Yesterday, though, was not one of those times. Asked to proved a list of top-five most-storied programs in college football history, Russo turned in homework with mostly correct answers. Oklahoma at No. 5, USC at No. 4, Alabama at No. 3, Michigan at No. 2, and Notre Dame at No. 1.

Reliably, the blowback cascaded forth. Which is a data point proving my working theory that people will just assume Russo is wrong even when he isn't because how could an old man know anything? How could the only person on television with a working appreciation for an era before quarterbacks named Mackenzie or Tanner or Bryson know anything?

It's as simple as this. Freaking out about Russo putting Notre Dame and Michigan atop this thing is only telling on yourself. Freaking out that the SEC only has one school on it is telling on yourself. No conference, by the way, is featured twice and if you'll sit down I can inform you that the locus of the college football world was not always located where it is now.

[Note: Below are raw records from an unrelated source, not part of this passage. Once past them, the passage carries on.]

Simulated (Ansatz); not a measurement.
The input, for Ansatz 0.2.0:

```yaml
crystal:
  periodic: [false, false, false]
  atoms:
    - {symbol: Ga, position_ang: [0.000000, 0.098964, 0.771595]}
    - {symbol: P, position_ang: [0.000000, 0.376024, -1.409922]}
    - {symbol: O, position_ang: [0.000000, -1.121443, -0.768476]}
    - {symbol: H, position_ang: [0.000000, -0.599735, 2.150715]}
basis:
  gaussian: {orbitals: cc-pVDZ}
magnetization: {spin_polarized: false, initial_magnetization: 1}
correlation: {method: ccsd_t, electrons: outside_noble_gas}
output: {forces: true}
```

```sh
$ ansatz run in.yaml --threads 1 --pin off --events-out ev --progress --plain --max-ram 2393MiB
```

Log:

Is this all dumb and trivial? Of course it is. Filler content on literally the slowest day on the sporting calendar is supposed to be. The point is, Russo is a necessary counter-balance to the crippling addiction of recency bias that plagues the sports punditry world. He may be loud wrong from time to time but at least he has some perspective. And I think it says more about the person who dismisses that perspective for the shiniest thing.

Russo's new gig has worked out splendidly for all involved. Including the viewer, who deserves to have their field of vision widened occasionally with a look into the past. Into the pre-Y2K world. To a time when the names Knute Rockne and Fielding Yost meant something. Because they still should.